Wallace Stegner described our national parks as America’s “best idea … absolutely American, absolutely democratic.” But our parks are just a small part of the nation’s public lands, which also include national monuments, national forests, wildernesses, wildlife refuges, recreation areas, and wild and scenic rivers. The federal government owns almost a quarter of the United States and almost twice that much of the West, peaking at an astounding 84.9 percent of Nevada. Since the founding of the Republic, Americans have argued over the best uses and management of the federal public lands—even disagreeing whether the federal government should continue to own them. These debates have grown more intense under the Trump Administration.

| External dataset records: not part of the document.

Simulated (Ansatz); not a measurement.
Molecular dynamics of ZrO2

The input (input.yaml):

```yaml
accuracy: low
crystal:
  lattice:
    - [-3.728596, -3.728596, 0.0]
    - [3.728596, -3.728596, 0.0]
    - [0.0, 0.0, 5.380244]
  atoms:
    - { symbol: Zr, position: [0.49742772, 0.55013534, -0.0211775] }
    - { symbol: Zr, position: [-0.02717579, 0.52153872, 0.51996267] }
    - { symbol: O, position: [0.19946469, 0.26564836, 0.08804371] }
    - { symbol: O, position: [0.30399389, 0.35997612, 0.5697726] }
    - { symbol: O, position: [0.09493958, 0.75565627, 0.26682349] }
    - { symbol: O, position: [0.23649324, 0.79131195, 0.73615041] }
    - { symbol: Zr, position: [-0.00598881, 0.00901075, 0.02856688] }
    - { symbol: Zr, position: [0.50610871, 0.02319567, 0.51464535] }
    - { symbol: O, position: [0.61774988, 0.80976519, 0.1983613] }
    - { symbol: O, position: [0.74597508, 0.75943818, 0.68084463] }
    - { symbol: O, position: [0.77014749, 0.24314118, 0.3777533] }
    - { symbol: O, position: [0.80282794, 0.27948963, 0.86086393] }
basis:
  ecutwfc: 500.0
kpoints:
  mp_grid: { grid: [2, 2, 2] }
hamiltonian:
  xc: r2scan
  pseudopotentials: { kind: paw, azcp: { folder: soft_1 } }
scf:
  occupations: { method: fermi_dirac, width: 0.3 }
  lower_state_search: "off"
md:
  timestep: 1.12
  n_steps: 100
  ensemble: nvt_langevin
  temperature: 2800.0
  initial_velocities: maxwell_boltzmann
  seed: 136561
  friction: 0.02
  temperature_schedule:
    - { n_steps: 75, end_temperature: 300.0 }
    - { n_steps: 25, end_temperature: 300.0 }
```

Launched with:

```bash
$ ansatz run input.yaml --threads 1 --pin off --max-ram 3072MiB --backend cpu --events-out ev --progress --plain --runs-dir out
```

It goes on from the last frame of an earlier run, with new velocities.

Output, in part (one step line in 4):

Many of the conflicts focus on the types and intensity of uses to which federal lands should be put. Should wildlife refuges be open for petroleum development? Should national parks allow hunting, snowmobiles, and other off-road vehicles? In other cases, private landowners complain about spillovers from neighboring public lands. Ranchers in the West, for example, long have complained about federal protection of wolves and wild horses. These public land debates can be heated and even deadly. In 2016, armed militants occupied the Malheur National Wildlife Refuge in Oregon to protest federal ownership; the occupation ultimately led to the shooting death of one of the militants.
We will begin at Stanford with several classes on the history and politics of the federal public lands, as well as an evaluation of the competing visions for their use. We then will travel to Utah to visit key public lands, meet with government officials and stakeholders on all sides of the issues, and study conflicts first hand. Utah is the perfect state for this intensive field experience. Outside of Nevada, Utah has the largest percentage of federal public lands (64.9%). It is home to five magnificent national parks. Yet Utah also has been home in recent years to a new Sagebrush Rebellion, battling against federal ownership and protection of the public domain. Utah has been the central focus of President Trump’s efforts to reverse the orders of previous presidents who protected large swaths of public lands, including Bears Ears and Grand Staircase-Escalante, from development by declaring them national monuments.
Students will complete assigned readings on the public lands over the summer. Once on campus, each student will choose a current public-land controversy to research and analyze. Students will write a 6-8 page paper and present their findings to the class in the last week of the course.
Students will arrive on campus on Monday, September 3 (Labor Day) and will be housed at Stanford before departing for the travel portion of the course. Travel expenses during the seminar will be provided (except incidentals) by the Bill Lane Center for the American West and Sophomore College.
This trip will include frequent hikes of up to 5-6 miles. Participants must be in physical shape to undertake these, and must bring waterproof hiking boots on the trip (should the cost of hiking boots represent a barrier to any admitted students, the Lane Center will provide assistance). Participants should be aware that, when traveling through rural and/or rugged areas, they must abide by strict safety guidelines and exhibit flexibility around meal options and other accommodations.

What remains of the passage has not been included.